The element of utility always rises in the background of the artistically good, and furniture development, where most successful, has followed an eclectic process that reflects, more or less faithfully, the growth of new needs according to the prevalence of new social manners and customs. It is a natural process to which we may not do violence with impunity. It is obviously best, therefore, to hold fast to the accepted period styles, which have both grace and vigour, until something preferable is devised to take their place, a thing which, judging from present indications, seems extremely unlikely to occur in the near future.
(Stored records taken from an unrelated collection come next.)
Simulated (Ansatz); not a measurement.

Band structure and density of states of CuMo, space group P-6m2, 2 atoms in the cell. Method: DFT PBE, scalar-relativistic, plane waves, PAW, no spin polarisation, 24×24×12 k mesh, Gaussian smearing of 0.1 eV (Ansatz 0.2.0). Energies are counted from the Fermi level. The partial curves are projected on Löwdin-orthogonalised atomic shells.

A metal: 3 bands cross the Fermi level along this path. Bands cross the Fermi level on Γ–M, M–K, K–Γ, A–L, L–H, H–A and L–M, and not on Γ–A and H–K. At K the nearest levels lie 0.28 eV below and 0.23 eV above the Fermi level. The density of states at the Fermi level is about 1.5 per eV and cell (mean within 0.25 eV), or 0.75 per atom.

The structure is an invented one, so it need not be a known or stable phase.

The necessity, then, for reproductions being plainly seen, the question arises: "How, or on what basis and principles, are we to choose reproductions that shall fill all requirements in point of accuracy and general acceptability!" To begin with, one must insist on absolute accuracy and truthfulness to originals and shun all presumptuous changes and "improvements," made by the modern artisan, who is too often prone to take unwarrantable liberties with the model from which he is working. This all important quality of accuracy may be said to consist in a most punctilious regard for correct proportion and an equally punctilious regard for correct detail.
The knowledge of and ability to judge accuracy of reproductions will come by persistently watching minute details of moulding, carving and the like and comparing them with other similar details on other pieces, being always on the watch, the while, to detect some difference. As stated before, with reference to antiques, constant examination and comparison are the bases of critical and authoritative knowledge. Train your eye - you can, by practice - to carry subtle proportions, the sweep of curves and every little particular of form and contour. The keenness of discrimination resulting from a conscientious study of details will at once detect and avoid anachronisms, such as William and Mary handles on a Chippendale chest of drawers - the writers saw such a thing recently - or a draw table as wide as a modern dining table, with stretchers of a much later date than the pattern of the legs would admit. The responsibility involved, indeed, and the accurate knowledge of detail and proportion needed in buying reproductions is even greater than in buying originals and often a keener eye and a sharper sense of proportion are required to detect inaccuracies which, though they may be individually almost imperceptible, at least to some eyes, nevertheless make a great difference in the sum total of appearance.
One of the aims throughout every chapter in the book has been to cultivate habits of close observation and discrimination, and if the reader once becomes proficient in these particulars it will be an easy matter to choose wisely and well, no matter what may be presented for critical examination.
As the old furniture we now so greatly prize was the work of the cabinet-maker with but a few highly trained men working under the individual eye of the master, he himself often doubtless doing some of the more critical pieces of carving with his own hand, it is the cabinet-maker who perhaps gives us the best reproductions to-day. He is usually also a dealer in antiques, familiar with and appreciative of every excellence of the old work: his reproductions are mostly those of the best antique specimens which come under his hand and not the stock pieces found in almost every shop. He does not adapt but reproduces, and his furniture is mostly hand-work.
In this latter fact lies a great advantage. It gives the indefinable mark of the individual and not of the machine: the carving of the best cabinet-makers will be incisive and vigorous; the flat spaces about it will be smooth but it will be the smoothness of hand-cut work, showing the slight irregularity or waviness of surface left by the tool and not the dead flatness of machine work. The curve of a cabriole leg will have life, and if there is a ball-and-claw foot the claw will grasp the ball, it will have tenseness and sharpness of knuckle. And the finish - it will be soft and waxlike, not glassy and hard. In short, such furniture will have the characteristics of the old work, it will look the part, and the price will usually be rather less than that asked in the shops for the best grade of factory work. But - and there is always a but - be sure you find your man: there are but few of him, even in the large cities: of the rank and file it is well to beware.
In the factory work there are likewise many grades. The best of those makers whose names are familiar through advertisements in high-class magazines, and whose work is handled by equally high-class stores, do thoroughly reputable work, the lumber is well seasoned, their furniture is put together to stay, and their workmen are expert. Some of those establishments make faithful reproductions, others whose mechanical work is as excellent show a constant tendency to adapt - a tendency unnecessary and foolish both because the man who can improve upon the best styles of the seventeenth and eighteenth centuries has yet to be born, and because those styles were of eminent practicality they are perfectly susceptible of reproduction. Furthermore it is a tendency which, with the growing knowledge of the real on the part of the buyers, can only result, and more is the pity, in injury to the makers' own business and to their discredit.